[Air-l] teens and myspace
Sangeet Bhullar
sangeet at wisekids.org.uk
Tue Feb 28 07:29:16 PST 2006
Hi Nancy,
Danah Boyd has written an interesting paper that discusses this, see:
http://www.danah.org/papers/AAAS2006.html
There is also more discussion at:
http://many.corante.com/archives/2006/02/21/the_significance_of_myspace.
php
Best,
Sangeet Bhullar
Executive Director
WISE KIDS
email: sangeet at wisekids.org.uk
skype id: sangeetbhullar
-----Original Message-----
From: air-l-bounces at listserv.aoir.org
[mailto:air-l-bounces at listserv.aoir.org] On Behalf Of Nancy Baym
Sent: 28 February 2006 15:11
To: air-l at aoir.org
Subject: [Air-l] teens and myspace
I have a question for those of you working with youth culture,
particularly but not just around MySpace.

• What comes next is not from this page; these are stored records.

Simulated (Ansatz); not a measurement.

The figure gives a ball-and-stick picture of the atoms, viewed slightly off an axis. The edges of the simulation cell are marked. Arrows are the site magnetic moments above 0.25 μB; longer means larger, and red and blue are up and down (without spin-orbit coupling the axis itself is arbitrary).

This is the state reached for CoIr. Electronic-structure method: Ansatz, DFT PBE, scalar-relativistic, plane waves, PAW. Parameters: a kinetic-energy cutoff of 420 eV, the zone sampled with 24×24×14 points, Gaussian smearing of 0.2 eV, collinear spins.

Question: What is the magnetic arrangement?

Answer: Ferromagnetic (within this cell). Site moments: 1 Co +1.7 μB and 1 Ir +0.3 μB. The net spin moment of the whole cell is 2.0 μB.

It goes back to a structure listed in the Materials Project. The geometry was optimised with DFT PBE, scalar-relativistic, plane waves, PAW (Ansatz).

I have been interested recently by what I perceive as a gap between
the ways in which most of us *use* the internet socially (ie, often
without big issues about it) and the way we *think* about using the
internet socially (ie, a poor substitute for more meaningful
face-to-face interaction). Recently a number of adults have said to
me that this gap between action and perception, which they
acknowledge in themselves, is completely gone with teens, what with
myspace and all.
My question is whether youth really perceive their online
communication to be completely non-problematic compared to
face-to-face communication, or if even amongst teens there is a sense
that it might be a little pathetic or embarrassing to use the
internet socially (even amongst those who do). Is the stigma around
online socializing really completely gone for youth? Of course,
adults always perceive kids as way better and more comfortable with
the net than they are, which makes me wonder if this sense that kids
have no sense of stigma is adult perception vs youth reality.